Did you dream of being a musical sensation when you were a child? Or a ballerina? Or a professional athlete?

Binyamin Wenger of Bergenfield loves football and says, “I wish one day I could be in the NFL.” The third grader who attends RYNJ is not sitting and waiting for his football dreams to come true. He is a two-year veteran of the Bergenfield Bears football team. Binyamin, who is 8-years old, was the first Orthodox boy to join the league (two other boys joined as well, but dropped out after one year). This year Binyamin’s little brother is also in the league.

Binyamin loves the contact element in football. He says, “I am a big guy, and I like to tackle people.” Binyamin is the tallest and biggest kid in his class and is also very athletic. Ronit Wenger, Binyamin’s mother notes that her son plays in the Mitch Gross Basketball League and on the PAL baseball team. Chris Brooks, Binyamin’s coach says, “He’s the best. He can be outstanding. He is stepping up to the physical demand of football.” By the way, Binyamin is a two-way player. He is a center when his team is on offense and plays nose guard when his team is on defense.

While Binyamin loves being part of the Bears, there are certain challenges he and his family face. The biggest challenge is the league’s schedule. Binyamin has the skill level to be on the A team. However, the A team plays six of its eight games on Saturdays and Binyamin won’t play on Shabbos.

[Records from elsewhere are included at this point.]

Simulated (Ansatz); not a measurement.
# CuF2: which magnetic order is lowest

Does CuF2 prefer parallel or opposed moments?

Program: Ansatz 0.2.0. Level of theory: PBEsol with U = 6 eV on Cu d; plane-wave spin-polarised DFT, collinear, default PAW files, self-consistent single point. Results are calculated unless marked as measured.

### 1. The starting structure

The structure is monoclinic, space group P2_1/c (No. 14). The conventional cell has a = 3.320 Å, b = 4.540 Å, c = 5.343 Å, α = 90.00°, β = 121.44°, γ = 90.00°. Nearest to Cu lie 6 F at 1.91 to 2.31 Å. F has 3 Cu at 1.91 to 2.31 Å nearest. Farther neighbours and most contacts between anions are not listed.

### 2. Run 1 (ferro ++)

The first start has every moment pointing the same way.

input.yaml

When asked why he won’t play on Shabbos, Binyamin said, “Cause I’m Orthodox, and we don’t play organized sports on Shabbos.” While his parents were the prime decision makers on this, Binyamin dealt it with rather easily. Ronit, who said she and husband Amnon talked about it with Binyamin at length beforehand, noted, “I don’t think he thinks about it on Shabbos.” She added that Binyamin is excited to check email after Shabbos, so he can read the message he gets about the results of the game. Fortunately, the B team plays the majority of its games on Sunday and Binyamin plays in those games. “It [the decision not to play on Saturday] wasn’t hard ’cause I got to play on Sunday.”

The challenge goes beyond the games on Shabbos. Binyamin is the Bergenfield Bears version of Jackie Robinson. His religious commitments make him different from the rest of the team. Overcoming this difference and fitting into the team was initially a challenge. Besides figuring out how to pronounce his name–they call him Bin now–the other kids were not sure how to approach Binyamin and he them. Ronit says, “He was shy at first. He had to learn how to make friends that were not like him.” However, Ronit adds, soon enough the other boys warmed up to Binyamin, and he became part of the crew. Part of the reason this transition occurred was because they saw Binyamin’s commitment and skill.

However, Binyamin’s teammates didn’t understand why he couldn’t play on Saturday. Binyamin notes one exchange he had with a teammate. “He said, ‘Why don’t you play on Saturday games?’ and I said we’re religious. They kept asking and the coach explained.” Coach Brooks knew there would be issues when Binyamin joined the team, but was happy to handle the challenge. In fact, he wanted it. He said, “I actively looked to recruit through that community. I wanted to bridge the gap between the Jewish and non-Jew community.”

Coach Brooks, who noted that Binymin’s schedule has not been a distraction at all, is happy to be able to accommodate the Wengers. He adds, “Sports doesn’t involve faith or religion. It’s just a bunch of kids having fun.”

Binyamin is not the only one who is breaking ground. Ronit says, “It’s a different mom experience being the only Jew. People are not talking about Shabbos or shul.” Many of the parents have noted that Binyamin is the only Orthodox kid to play in the league. This has drawn questions about her religious affiliation and traditions. These conversations come from curiosity and are helping to bridge the gap between the communities. In fact, one parent said to Ronit, “You’re so normal.”

While Binyamin and the other boys love playing in the league, it is a tremendous time commitment. The preseason starts in August, and the league runs through mid-November. During the season, the team practices every Tuesday, Wednesday, and Thursday for 2.5 hours, and they have a walk through on Friday. Practice is more intense during preseason. However, it’s not only about football, Amnon says. “Coach Brooks tells parents that kids should not come to practice if they don’t do their homework.” Discipline is certainly required!

Binyamin is gaining self-discipline, among other things, and is flourishing in the league. He recalls his favorite memory. His team had to win in order to make the playoffs. “I scored a safety and my team won by two points, 15-13. If we would have had a tie, we wouldn’t have made the playoffs.”

Binyamin’s big moment came in a game that was supposed to be played on at Saturday, but got pushed to Sunday due to rain. That was surely one prayer answered. Now, if only Binyamin’s favorite NFL team–the Jets–could have a few prayers answered.